As far as I can tell, no changes are visible, but then I am not using the highest resolution data available. Small changes might be detectable in the highest resolution using good detection software. Overall, the gully drops about 3,000 feet.

The white dot in the overview map above marks the location, on the southwest interior rim of an unnamed 30-mile wide crater. This region in the Martian cratered highlands was featured in a four part cool image series I did back 2023 (here, here, here, and here), with this as my conclusion:

Overall, our short survey of the southern cratered highlands suggests that the glacial material and ice found in the southern mid-latitudes affects the Martian surface differently than in the northern lowland plains. In the north the craters and the surrounding terrain often appear blobby, as if the ice is close to the surface and also a dominant component of the ground. Impacts therefore cause significant soft melt features, with craters often heavily distorted. Similarly, there is evidence of the existence of past mud volcanoes that once spewed water and mud from below ground.

In the south however the surface is at a higher elevation, and it appears the ice layer is deeper underground. Thus, it appears the ground is more firm, and the only obvious evidence of an underground layer of ice is revealed when sublimation and the subsequent erosion produce these large pits inside craters.

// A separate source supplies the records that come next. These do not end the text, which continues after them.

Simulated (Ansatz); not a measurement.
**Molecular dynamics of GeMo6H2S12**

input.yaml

In the case of this crater, a small impact on its interior southwest slope apparently caused that underground layer of ice to melt temporarily and flow downhill, leaving behind the gully and flow features we see today. Based on the two MRO pictures taken a full Martian year apart, it appears the feature is generally stable and thus likely old, left over from that impact. If things are changing seasonally they are doing so in small amounts and slowly.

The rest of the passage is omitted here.